By Dan Levine and Heather Somerville
SAN FRANCISCO (Reuters) - A U.S. judge on Thursday rejected an attempt by Uber Technologies Inc to settle a class action lawsuit with drivers who claimed they were employees entitled to expenses.
In a case that has been closely watched in Silicon Valley, where many companies use on-demand workers, U.S. District Judge Edward Chen in San Francisco ruled that the settlement was not fair or adequate for drivers.
Some drivers had objected to terms of the settlement valued at up to $100 million, which would have affected roughly 385,000 current and former drivers in California and Massachusetts.
Uber drivers contended in the lawsuit they should be deemed employees and entitled to reimbursement for expenses, including gasoline and vehicle maintenance. Those expenses are now borne by the drivers.
The proposed settlement would have kept drivers classified as independent contractors. Several drivers who were part of the class filed objections with the court, particularly because the proposed amount was well below the total potential damages in the case of roughly $850 million.
Chen noted that part of the proposed settlement, $16 million, would only have been paid to drivers if Uber's valuation grew by a certain benchmark within a year of any initial public offering.
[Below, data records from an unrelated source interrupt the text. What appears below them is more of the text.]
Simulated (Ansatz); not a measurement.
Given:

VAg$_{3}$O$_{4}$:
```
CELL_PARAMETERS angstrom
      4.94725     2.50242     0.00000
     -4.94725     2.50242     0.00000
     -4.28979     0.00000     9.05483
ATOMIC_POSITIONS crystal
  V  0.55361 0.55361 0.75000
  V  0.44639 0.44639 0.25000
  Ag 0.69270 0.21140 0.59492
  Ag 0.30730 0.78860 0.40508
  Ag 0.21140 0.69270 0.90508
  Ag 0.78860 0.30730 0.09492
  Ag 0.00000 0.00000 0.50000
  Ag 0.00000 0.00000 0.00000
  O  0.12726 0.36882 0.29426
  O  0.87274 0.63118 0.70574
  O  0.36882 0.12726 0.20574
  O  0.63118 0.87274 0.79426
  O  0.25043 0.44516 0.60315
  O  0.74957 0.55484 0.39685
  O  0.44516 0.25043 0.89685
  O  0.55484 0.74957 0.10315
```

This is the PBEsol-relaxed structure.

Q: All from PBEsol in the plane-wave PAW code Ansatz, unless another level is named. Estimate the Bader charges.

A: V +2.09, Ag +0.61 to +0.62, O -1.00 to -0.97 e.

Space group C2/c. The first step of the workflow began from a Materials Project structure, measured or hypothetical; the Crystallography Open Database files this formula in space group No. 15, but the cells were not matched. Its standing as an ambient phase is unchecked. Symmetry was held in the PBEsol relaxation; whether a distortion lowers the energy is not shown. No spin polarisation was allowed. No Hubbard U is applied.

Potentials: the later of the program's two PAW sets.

Because Uber could not provide specific information that such an outcome was likely, Chen said he would not consider those dollars as part of the settlement. The remaining $84 million, Chen said, represented a "substantial discount" on the full value of driver claims.
In a statement, Uber said it believed the settlement was fair and reasonable.
"We're disappointed in this decision and are taking a look at our options," the company said.
An attorney for drivers could not immediately be reached.